Actor enters innocent plea

Former 'Baretta' star pleads not guilty to murdering his wife

Friday, March 28, 2003

— Actor Robert Blake pleaded innocent to murdering his wife Thursday in his first appearance since he was released on bail.

During an arraignment, Blake and co-defendant Earle Caldwell waived their rights to a speedy trial until October, when proceedings are likely to begin.

Deputy Dist. Atty. Pat Dixon read off the charges against Blake: murder, solicitation to murder, conspiracy and the special circumstance of lying in wait.

"Mr. Blake, to those charges how do you plead?" Dixon asked.

"Not guilty, sir," said Blake, star of the old "Baretta" TV detective series.

Caldwell, Blake's former handyman-bodyguard, pleaded innocent to a murder conspiracy charge.

Prosecutors filed a new nine-page set of allegations compiled from testimony during the defendants' preliminary hearing, in which they were ordered to stand trial.

The document showed that the case against Blake depends almost entirely on the testimony of two aging stuntmen who said Blake solicited them to murder his wife. They said they refused and suggest he took the matter into his own hands.

The 69-year-old actor is accused of killing 44-year-old Bonny Lee Bakley on May 4, 2001, after they dined at Vitello's restaurant, Blake's longtime hangout in his Studio City neighborhood.

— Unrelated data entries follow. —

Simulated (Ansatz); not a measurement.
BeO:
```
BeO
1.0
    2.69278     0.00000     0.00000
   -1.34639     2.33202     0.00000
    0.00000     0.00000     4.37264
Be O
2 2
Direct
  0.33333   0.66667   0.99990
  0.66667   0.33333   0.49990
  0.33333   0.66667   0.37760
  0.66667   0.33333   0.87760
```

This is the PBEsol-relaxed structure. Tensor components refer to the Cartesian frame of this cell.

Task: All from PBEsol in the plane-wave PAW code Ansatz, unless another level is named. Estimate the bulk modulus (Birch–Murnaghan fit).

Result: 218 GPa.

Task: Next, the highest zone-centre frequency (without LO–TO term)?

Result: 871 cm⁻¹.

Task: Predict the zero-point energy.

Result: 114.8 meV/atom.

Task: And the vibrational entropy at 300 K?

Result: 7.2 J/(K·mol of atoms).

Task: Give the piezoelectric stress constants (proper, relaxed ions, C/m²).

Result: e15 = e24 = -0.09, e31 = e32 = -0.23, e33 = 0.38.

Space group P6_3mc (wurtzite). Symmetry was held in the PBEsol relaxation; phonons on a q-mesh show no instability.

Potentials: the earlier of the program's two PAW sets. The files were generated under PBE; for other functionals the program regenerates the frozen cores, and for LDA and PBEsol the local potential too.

Blake claimed he found his wife shot in the head and upper body in their car after he went back to the restaurant to retrieve a handgun he carried for protection.

Prosecutors said Blake despised Bakley, a con artist with a criminal record, and wanted to find a way to get rid of her but keep their baby. Blake has suggested Bakley was killed by a victim of one of her schemes.

The prosecution's key piece of evidence is a prepaid telephone card on which Blake allegedly made 56 calls to one of the stuntmen allegedly solicited as a killer. Prosecutors also say Blake withdrew $126,000 from one of his bank accounts in the months before the killing.

The new allegations list 38 overt acts, only four of which mention Caldwell, who is free on $1 million bail posted by Blake last year.

Prosecutors have characterized a list found in Caldwell's car as a shopping list for murder. It includes such items as shovels, a sledge, duct tape, lye, pool acid and the notation: "Get blank gun ready." His lawyer has said the list includes typical handyman items.

Superior Court Judge Darlene Schempp initially proposed a May trial date, but Blake's lawyer Thomas Mesereau Jr. said the defense needed more time to test evidence.